Structure of the Major
The English Major
The study of literature includes analysis and interpretation of aesthetics, investigation into literary history, the placement of literature within its contemporaneous cultural contexts, and immersion in the careers and works of individual authors. The English Major curriculum draws together all these aspects of literary study, with each course emphasizing one of these approaches.
Our courses are organized by categories. Students begin with Gateway courses that survey the broad history of British and American literature. They proceed by taking at least one course in each of four groups organized by the primary approaches to literary study: courses in Genre and Aesthetics, courses that focus on History and Literary History, courses that examine Culture through literary objects, and courses that study the work of a Single Author. Two of the courses students select from these groups must focus on literature written before 1800. Students may take additional electives from any of the four groups, as well as from 300-level Writing or Creative Writing courses. Students conclude their major with a required Senior Seminar course.*
All English majors, except late declarers, must pre-register in the spring of their sophomore year for the major seminar. Majors and their advisers plan individual programs to meet these requirements and to include work in the major literary genres.

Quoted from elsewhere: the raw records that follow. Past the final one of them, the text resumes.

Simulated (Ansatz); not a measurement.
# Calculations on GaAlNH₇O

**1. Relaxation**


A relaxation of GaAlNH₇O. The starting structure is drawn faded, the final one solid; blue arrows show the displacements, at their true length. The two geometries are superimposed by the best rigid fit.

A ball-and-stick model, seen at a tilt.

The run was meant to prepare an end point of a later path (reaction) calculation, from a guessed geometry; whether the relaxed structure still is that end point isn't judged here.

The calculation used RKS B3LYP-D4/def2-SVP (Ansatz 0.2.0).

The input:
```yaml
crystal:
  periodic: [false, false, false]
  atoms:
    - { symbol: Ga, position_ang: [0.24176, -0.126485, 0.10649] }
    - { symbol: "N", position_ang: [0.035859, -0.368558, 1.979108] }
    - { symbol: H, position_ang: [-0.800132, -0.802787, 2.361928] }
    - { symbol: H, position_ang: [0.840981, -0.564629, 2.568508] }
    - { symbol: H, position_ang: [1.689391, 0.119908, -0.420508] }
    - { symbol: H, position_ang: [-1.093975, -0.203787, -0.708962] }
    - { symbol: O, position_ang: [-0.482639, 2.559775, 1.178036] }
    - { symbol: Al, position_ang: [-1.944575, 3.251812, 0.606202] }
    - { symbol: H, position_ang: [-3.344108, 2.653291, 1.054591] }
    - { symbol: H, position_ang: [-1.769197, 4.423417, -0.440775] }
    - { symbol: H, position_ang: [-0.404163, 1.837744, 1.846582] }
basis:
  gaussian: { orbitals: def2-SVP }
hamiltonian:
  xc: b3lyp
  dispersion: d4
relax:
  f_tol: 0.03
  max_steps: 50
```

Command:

Note: A minimum grade-point average of 2.0 in courses which comprise the major or minor is required for graduation with any major or minor this department offers.
*Students declaring the major in academic year 2018-19 and following will not be required to take a Senior Seminar course (ENG 399). Instead, they will be required to take ENG 290, “Foundations in Literary Criticism,” as early as possible in their academic career.
The major in English requires a minimum of 33 hours in courses ENG 150 and above. (WRI 105 and 111, basic writing requirements, do not count toward the major or minor nor count as a divisional requirement.) The courses for the major must include the gateway course ENG 265; either of the two gateway courses ENG 266 or ENG 275; one 300-level English from each of four groups as described below (I: Genre and Aesthetics; II: History and Literary History; III: Culture; IV. Single Author), the senior seminar ENG 399*, and 9 hours of electives at the 300 level, which may include up to two 300-level Creative Writing or Writing courses (CRW 383, CRW 397, CRW 398, WRI 392, WRI 399). The remaining 3 hours for the major may be fulfilled with any ENG course at the 100 level or above, or with a 3-hour 200-level course in either Creative Writing or Writing. All English majors must pre-register in the spring of their junior year for the senior seminar ENG 399.*
2 of the 300-level ENG courses taken for the major must be in pre-1800 British literature. Designated courses fulfill both a Group requirement and the pre-1800 British requirement.
Majors and their advisers plan individual programs to meet these requirements: majors are urged to take their gateway requirements as early as possible in their college careers. No more than two courses (6 hours) taken elsewhere may be counted toward the 24 hours of 300-level English courses required for the major. This limitation applies to courses taught in approved non-Wake Forest programs, not to courses in programs offered or sponsored by Wake Forest.
For a checklist of requirements for the major, click here.
*Students declaring the major in academic year 2018-19 and following will take an additional gateway course—ENG 290, “Foundations in Literary Criticism”—instead of ENG 399, the Senior Seminar.
Major Gateway Courses
The courses for the English major must include the gateway course ENG 265; and either of the two gateway courses ENG 266 or ENG 275. All prospective English majors should take ENG 265, 266 or 275 for their Division II literature requirement, rather than the 100 level courses (ENG 150, 165, 175, 185, 190).
ENG 265. British Literature Before 1800 and Introduction to the Major. (3h) Gateway course for the major. Significant works from the British literary tradition before 1800 and introduction to key ideas in literary interpretation. Required for all majors. (D)
ENG 266. British literature 1800 to the Present. (3h) Gateway course for the major. Significant works from the British and postcolonial literary traditions since 1800. Either 266 or 275 required for all majors. (D)
ENG 275. American Literature. (3h) Gateway course for the major. Significant works from the American literary tradition. Either 275 or 266 required for all majors. (D)
Note: Students declaring the major in academic year 2018-19 and following must take ENG 290: Foundations in Literary Criticism. For continuing students, the course is available as an elective in the major:
ENG 290. Foundations in Literary Criticism. (3h) Gateway course that considers figures and schools of thought significant in the history of literary criticism. (D).